Relive the ’90s Fashion Heyday With “Re-Edition” Magazine

Despite frequent declarations that “print is dead,” new magazines are cropping up well into 2015, the majority of which propose a print product as an outlet for creative freedom free from the restraints of business or the page-view demands of the Internet.

The latest to tackle the theme is Re-Edition, a quarterly publication from Belgium and England that combines archive photography with new commissions. The first issue includes highlights like a reprint of a Vivienne Westwood editorial from The Face; a 28-page retrospective of images by Mark Borthwick; a selection of works from Dash Snow, Mike Brodie, and Jim Goldberg; and new editorials from fashion industry up-and-comers Harley Weir, Charlie Engman, and Rachel Chandler.

“I think we have some kind of instinctive connection to the past that we need to move forward,” Re-Edition cofounder Fay Waters told Style.com of the decision to publish a magazine with both new and old imagery. “You can look at the past and also look forward to something completely new and unknown, and it’s most exciting to mix the two.”

The decision to republish archive stories goes hand in hand with fashion’s current obsession with nostalgia, from the bohemian babes of the ’70s to the goths of the ’90s who ruled the Fall runways. “I think designers are definitely looking to the past, in the same way we find archival photography that is very relevant to what’s happening now,” Waters explained.

The magazine also harkens to the trend of #TBTing iconic imagery on social media, but to the editors of Re-Edition, the feeds are getting so crowded with heroic images that each is losing its meaning. “We wanted to take archive images out of this clutter and showcase them as they ran originally,” Waters said of the choice to create a print product versus a digital stream of imagery.
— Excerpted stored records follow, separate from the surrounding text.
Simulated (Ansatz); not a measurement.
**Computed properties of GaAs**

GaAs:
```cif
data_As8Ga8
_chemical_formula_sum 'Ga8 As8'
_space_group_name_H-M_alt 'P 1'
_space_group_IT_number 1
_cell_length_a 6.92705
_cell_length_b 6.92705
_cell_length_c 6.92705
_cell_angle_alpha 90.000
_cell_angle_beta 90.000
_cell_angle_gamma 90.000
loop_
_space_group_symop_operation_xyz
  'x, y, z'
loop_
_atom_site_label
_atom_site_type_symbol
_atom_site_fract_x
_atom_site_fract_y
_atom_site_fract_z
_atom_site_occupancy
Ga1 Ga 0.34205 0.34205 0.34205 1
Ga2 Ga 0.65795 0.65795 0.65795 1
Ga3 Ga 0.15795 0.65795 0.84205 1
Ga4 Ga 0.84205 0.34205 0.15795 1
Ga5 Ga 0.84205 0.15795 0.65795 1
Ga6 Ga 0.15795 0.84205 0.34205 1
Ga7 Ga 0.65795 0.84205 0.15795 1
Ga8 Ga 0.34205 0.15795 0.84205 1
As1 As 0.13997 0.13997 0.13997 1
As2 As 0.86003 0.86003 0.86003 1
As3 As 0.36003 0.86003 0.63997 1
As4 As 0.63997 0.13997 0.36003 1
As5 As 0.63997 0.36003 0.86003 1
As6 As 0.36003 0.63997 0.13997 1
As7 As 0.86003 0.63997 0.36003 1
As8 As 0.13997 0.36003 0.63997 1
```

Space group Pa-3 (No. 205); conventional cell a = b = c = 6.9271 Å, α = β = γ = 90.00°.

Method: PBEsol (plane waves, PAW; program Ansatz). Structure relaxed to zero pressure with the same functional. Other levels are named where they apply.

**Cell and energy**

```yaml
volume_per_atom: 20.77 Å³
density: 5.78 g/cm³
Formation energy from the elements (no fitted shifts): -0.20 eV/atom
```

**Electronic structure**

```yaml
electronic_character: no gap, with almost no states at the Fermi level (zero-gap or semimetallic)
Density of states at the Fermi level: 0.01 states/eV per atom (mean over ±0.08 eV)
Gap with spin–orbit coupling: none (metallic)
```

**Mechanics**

The magazine chooses to champion the photography of past and present by inclusion alone, without any written articles to accompany the works. Also missing from the pages of Re-Edition: ads. Although that’s something the editors are willing to change. “We want to find different ways of working with designers and brands, where they will give us a piece of their world, in a way,” explained Waters of the mag’s sponsor-based advertising strategy. On a quarterly publishing schedule with global distribution, that’s a bridge the magazine will have to cross sooner than later.